“In the centre of every whirling wheel, there is an absolutely still point.
Weary of the whirl? Go rest in the centre.” Swami Veda Bharati
“Meditation is a method of exploring inner dimensions of life and to introduce you to yourself on all levels. We train the mind to let go of its tendencies to think, analyze, remember, or solve problems and relax into a clear, quiet, focus within.” Swami Rama of the Himalayas
How do we get to this still point? This clear, quiet, focus within? We systematically remove the obstacles to this knowing and there is an ever-expanding awareness of what never changes, what is never harmed, that is always here. A phrase we use to describe our true nature is “ever pure, ever wise, ever free”.
What is freedom? What keeps us stuck? What are the obstacles to knowing inner peace? What disturbs our mind? A big part of the answer is in my book, Friends With Your Mind, How To Stop Torturing Yourself With Your Thoughts.
I love how yoga philosophy is organized into 8 steps or rungs. This isn’t a ladder in the sense of moving sequentially up. We do them in order and we also keep working with all of the steps.

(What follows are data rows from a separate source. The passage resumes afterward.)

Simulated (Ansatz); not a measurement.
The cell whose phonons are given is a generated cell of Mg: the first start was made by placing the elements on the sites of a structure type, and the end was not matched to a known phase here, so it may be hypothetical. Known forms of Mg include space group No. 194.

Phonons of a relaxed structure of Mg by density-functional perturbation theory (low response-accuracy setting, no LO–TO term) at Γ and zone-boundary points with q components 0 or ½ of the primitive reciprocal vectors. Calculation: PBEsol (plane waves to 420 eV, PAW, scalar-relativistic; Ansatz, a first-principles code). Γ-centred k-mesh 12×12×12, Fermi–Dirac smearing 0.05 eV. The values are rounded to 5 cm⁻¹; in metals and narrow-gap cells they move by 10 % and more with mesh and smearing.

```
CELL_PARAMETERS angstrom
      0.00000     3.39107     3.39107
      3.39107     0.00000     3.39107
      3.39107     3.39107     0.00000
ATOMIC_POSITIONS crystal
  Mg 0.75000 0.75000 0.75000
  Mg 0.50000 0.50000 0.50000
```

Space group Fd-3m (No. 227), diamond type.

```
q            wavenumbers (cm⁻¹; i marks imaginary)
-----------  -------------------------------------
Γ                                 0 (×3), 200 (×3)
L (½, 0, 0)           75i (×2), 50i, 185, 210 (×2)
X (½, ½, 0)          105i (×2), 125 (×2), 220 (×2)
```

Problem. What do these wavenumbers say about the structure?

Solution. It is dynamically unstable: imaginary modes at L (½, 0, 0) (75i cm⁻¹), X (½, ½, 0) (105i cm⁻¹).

“Here is a hero’s journey of courage and compassion. It is a step by step journey of how to take the mystery out of healing the nervous system. Lynn is a master at breaking down the elements needed toward becoming intimate with how our thinking and nervous system works and making positive change, replacing confusion with confidence.” Sutra Ray Robinson, Wake Up Sessions
We begin with ten guidelines for daily life, the yamas and niyamas. They begin with kindness and truth and include cultivating contentment, letting go of attachment and self-study. Our life needs to “work” for our mind to be healthy and calm.
The third and fourth steps are asana (yoga poses) and pranayama, working with our body, breath and energy. We need a fit vessel. It is difficult to meditate if our body is sluggish or our nervous system is in a state of alarm.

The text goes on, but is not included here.